[slurm-users] Problem with slurmctl communication with clurmdbd
Barbara Krašovec
barbara.krasovec at ijs.si
Wed Nov 29 07:46:34 MST 2017
Did you upgrade SLURM or is it a fresh install?
Are there any associations set? For instance, did you create the cluster with sacctmgr?
sacctmgr add cluster <name>
Is mariadb/mysql server running, is slurmdbd running? Is it working? Try a simple test, such as:
sacctmgr show user -s
If it was an upgrade, did you try to run the slurmdbd and slurmctld manuallly first:
slurmdbd -Dvvvvv
Then controller:
slurmctld -Dvvvvv
Which OS is that?
Is there a firewall/selinux/ACLs?
Cheers,
Barbara
> On 29 Nov 2017, at 15:19, Bruno Santos <bacmsantos at gmail.com> wrote:
>
> Thank you Barbara,
>
> Unfortunately, it does not seem to be a munge problem. Munge can successfully authenticate with the nodes.
>
> I have increased the verbosity level and restarted the slurmctld and now I am getting more information about this:
> Nov 29 14:08:16 plantae slurmctld[30340]: Registering slurmctld at port 6817 with slurmdbd.
> Nov 29 14:08:16 plantae slurmctld[30340]: error: slurm_persist_conn_open: Something happened with the receiving/processing of the persistent connection init message to localhost:6819: Initial RPC not DBD_INIT
> Nov 29 14:08:16 plantae slurmctld[30340]: error: slurmdbd: Sending PersistInit msg: No error
> Nov 29 14:08:16 plantae slurmctld[30340]: error: slurm_persist_conn_open: Something happened with the receiving/processing of the persistent connection init message to localhost:6819: Initial RPC not DBD_INIT
> Nov 29 14:08:16 plantae slurmctld[30340]: error: slurmdbd: Sending PersistInit msg: No error
> Nov 29 14:08:16 plantae slurmctld[30340]: fatal: It appears you don't have any association data from your database. The priority/multifactor plugin requires this information to run correctly. Please check your database connection and try again.
>
> The problem seems to somehow be related to slurmdbd?

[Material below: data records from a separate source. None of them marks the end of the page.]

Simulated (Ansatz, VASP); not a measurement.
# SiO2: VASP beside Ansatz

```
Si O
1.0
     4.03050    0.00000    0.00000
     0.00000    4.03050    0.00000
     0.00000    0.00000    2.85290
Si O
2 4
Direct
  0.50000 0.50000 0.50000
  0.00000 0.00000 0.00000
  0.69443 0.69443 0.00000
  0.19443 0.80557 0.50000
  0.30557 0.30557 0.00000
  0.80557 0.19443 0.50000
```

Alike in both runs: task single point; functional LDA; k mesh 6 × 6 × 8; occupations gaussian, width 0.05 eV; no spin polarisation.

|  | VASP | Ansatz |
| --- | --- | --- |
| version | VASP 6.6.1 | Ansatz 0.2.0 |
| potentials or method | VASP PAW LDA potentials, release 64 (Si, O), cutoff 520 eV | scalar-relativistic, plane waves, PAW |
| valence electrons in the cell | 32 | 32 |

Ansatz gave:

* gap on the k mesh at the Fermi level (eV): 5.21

> I am a bit lost at this point, to be honest.
>
> Best,
> Bruno
>
> On 29 November 2017 at 14:06, Barbara Krašovec <barbara.krasovec at ijs.si <mailto:barbara.krasovec at ijs.si>> wrote:
> Hello,
>
> does munge work?
> Try if decode works locally:
> munge -n | unmunge
> Try if decode works remotely:
> munge -n | ssh <somehost_in_cluster> unmunge
>
> It seems as munge keys do not match...
>
> See comments inline..
>
>> On 29 Nov 2017, at 14:40, Bruno Santos <bacmsantos at gmail.com <mailto:bacmsantos at gmail.com>> wrote:
>>
>> I actually just managed to figure that one out.
>>
>> The problem was that I had setup AccountingStoragePass=magic in the slurm.conf file while after re-reading the documentation it seems this is only needed if I have a different munge instance controlling the logins to the database, which I don't.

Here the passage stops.